Recalling the Patrice Evra banger that gave Man Utd 30 seconds of joy

Manchester United fans didn’t have many causes to celebrate during David Moyes’ tenure as manager, but the Scot’s time in charge did provide one fleeing moment of unbridled joy at Bayern Munich. 

Football might be a results business first and foremost, but it’s also an industry that trades in moments.

You know exactly how you’re supposed to feel at the end of a season, whether it’s resulted in a trophy win, a relegation or something in between, but the most powerful reactions come when you’re caught by surprise.

By April 2014, Moyes’ six-year deal already looked to be in jeopardy, with reigning champions United sitting seventh in the league and seven points off a top-four spot.

Worse still, a 3-0 defeat at home to Liverpool had helped breathe life into their rivals’ title charge, and Brendan Rodgers’ team sat top of the table when their rivals turned to European responsibilities.

After scraping past Olympiakos in the last 16 thanks to a Robin van Persie hat-trick, the quarter-final stage was meant to be where their journey ended. Bayern were defending champions and had wrapped up the Bundesliga title before the end of March.
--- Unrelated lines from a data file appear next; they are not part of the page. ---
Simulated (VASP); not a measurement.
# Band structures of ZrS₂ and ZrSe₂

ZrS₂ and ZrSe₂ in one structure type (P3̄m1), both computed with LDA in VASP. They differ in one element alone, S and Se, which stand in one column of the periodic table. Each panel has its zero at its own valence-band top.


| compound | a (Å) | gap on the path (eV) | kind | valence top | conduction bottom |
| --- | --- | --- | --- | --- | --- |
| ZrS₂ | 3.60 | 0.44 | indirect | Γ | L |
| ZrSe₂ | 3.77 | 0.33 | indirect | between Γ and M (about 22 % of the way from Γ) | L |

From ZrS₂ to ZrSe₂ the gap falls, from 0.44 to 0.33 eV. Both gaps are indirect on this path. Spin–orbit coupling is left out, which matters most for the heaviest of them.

Moyes’ team wasn’t even able to take a lead to the Allianz Arena, with Bastian Schweinsteiger emphatically cancelling out Nemanja Vidic’s Old Trafford opener. It was a foregone conclusion. And then, for a fleeting moment, it wasn’t.

Normally, when a game drags on at 0-0, it paves the way for tension to be ramped up. It gives the team chasing a game the belief that maybe they could sneak an upset.

Here, though, it was the opposite if anything. Run down into a place of pessimism by just a few months under Moyes, plenty of United fans had convinced themselves that a longer goalless run would simply make their inevitable defeat all the more crushing.

The initial frustration would ensure the inevitable opener was followed by a dominant team releasing its frustration on a helpless enemy with goal after goal, and this felt more like a script than a suggestion.

But then the ball broke to Patrice Evra on the edge of the box, and he did this.

Evra wasn’t a goal threat on paper. He had scored just twice all season, and it was seven years – almost to the day – since his one and only previous Champions League strike for United in a 7-1 win over Roma.

It wasn’t that this sort of thing wasn’t meant to happen, but rather that – by any reasonable measure – it couldn’t.

This is exactly what makes the moment so wondrous. Winning when you’re supposed to carries an entirely different kind of sensation to winning when you’re not. It’s the feeling of having unlocked a secret code but in such a way that you’re forever unable to retain any knowledge of how you did so.

You can’t carry the memory with you to translate it into future glories because to do so would make it suddenly logical and remove its magic, and so the moment itself is all you have. And the shorter that moment is, the more intense it feels.

Bayern’s equaliser, less than a minute after the restart, simply serves to make the symbol of Evra’s goal more powerful.

It was never really something to protect in a traditional sense, and the movement from reaction to memory was sudden enough to essentially remove any idea of overlap. The hosts added two more to progress, and we always knew they would.

Thirty seconds within one football season is the equivalent of a single day in a person’s life: you can project meaning onto the before and after, but any effort to imbue meaning will run the risk of you rewriting what preceded the event from the vantage point of having already witnessed it.

However, the less time you have to let it soak in, be that due to denying yourself the opportunity or allowing someone else to do so, the harder it is to remove yourself from the purity of your instinctive reaction.

Fans can construct their histories of an era, landing on points at which everything changed, but it’s harder to do the same with ephemeral moments. Here, you have how it made you feel then and there, and nothing else. And why would you even want anything else?